The bias lies in the belief that these films are silly, dated, melodramatic, and that we shouldn’t take them seriously
That silliness needs the greatest defence of all. It’s not unintentional comedy, as some claim, but delightful, skillful, intentional comedy. We remember the wacky faces, the scenes at the Daily Bugle, the Macho Man Randy Savage cameos and the pizza delivery hijinks, and we presume it to be bad filmmaking, as if the film was aiming for The Dark Knight but landing on Macho Man. Spider-Man and Spider-Man 2 are comedies in the way that modern Marvel films can’t manage; they are funny rather than just jokey. Iron Man cracks one-liners and hangs around comic sidekicks, but there aren’t any set-pieces, gags, or visual jokes. Everything is reigned in before the audience is allowed to have more than the regulation amount of laughter. In these films, there is a sense of humour that underlies everything else.

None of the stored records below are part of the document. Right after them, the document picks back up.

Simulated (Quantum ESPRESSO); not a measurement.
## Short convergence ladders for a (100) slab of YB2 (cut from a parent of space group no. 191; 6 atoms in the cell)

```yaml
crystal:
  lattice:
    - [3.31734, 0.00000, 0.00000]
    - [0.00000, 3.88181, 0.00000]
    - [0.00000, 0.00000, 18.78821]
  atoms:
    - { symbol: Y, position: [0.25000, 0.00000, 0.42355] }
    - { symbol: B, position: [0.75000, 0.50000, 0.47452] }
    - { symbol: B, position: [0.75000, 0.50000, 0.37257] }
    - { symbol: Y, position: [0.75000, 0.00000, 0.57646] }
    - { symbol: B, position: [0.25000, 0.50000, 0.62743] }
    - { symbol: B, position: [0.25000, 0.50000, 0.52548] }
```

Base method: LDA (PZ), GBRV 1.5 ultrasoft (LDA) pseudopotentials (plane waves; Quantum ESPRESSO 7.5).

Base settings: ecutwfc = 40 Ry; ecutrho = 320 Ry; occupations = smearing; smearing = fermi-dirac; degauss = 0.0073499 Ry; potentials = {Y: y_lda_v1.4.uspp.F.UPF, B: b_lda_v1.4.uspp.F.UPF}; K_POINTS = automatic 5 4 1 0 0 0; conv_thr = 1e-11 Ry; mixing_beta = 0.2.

It’s best to view these films as melodrama rather than action. By our standards the effects look fake, but their artificiality only adds to the charm, like the painted backgrounds of the 50s. Peter Parker is the greatest example of this retro sensibility. The first film is set in the present of the early 00s, with frosted-tip-sporting bullies and Macy Gray concerts, but Peter Parker is an old-fashioned nerd straight outta Pleasantville. His introduction to the world showed him running to catch the school bus, with everyone inside laughing and pointing, except Mary Jane but including the bus driver; the whole world is out to get this kid! How is he so convincing and so captivating? Because Tobey Maguire sells it. In the internet era, an era of Tobey Maguire face compilations, memes, and clickhole articles, we have forgotten the genuine strength of this performance. That he has such a meme-able face is no accident – it’s so easy to draw because it was drawn first. It springs right from the pages of the comic. When taken as a whole performance in a retrospective and self-conscious film, Maguire zooms past funny towards pitiful, heartbreaking, and triumphant. Our superheroes now are cool and captivating, but we don’t root for them the same way we root for Peter.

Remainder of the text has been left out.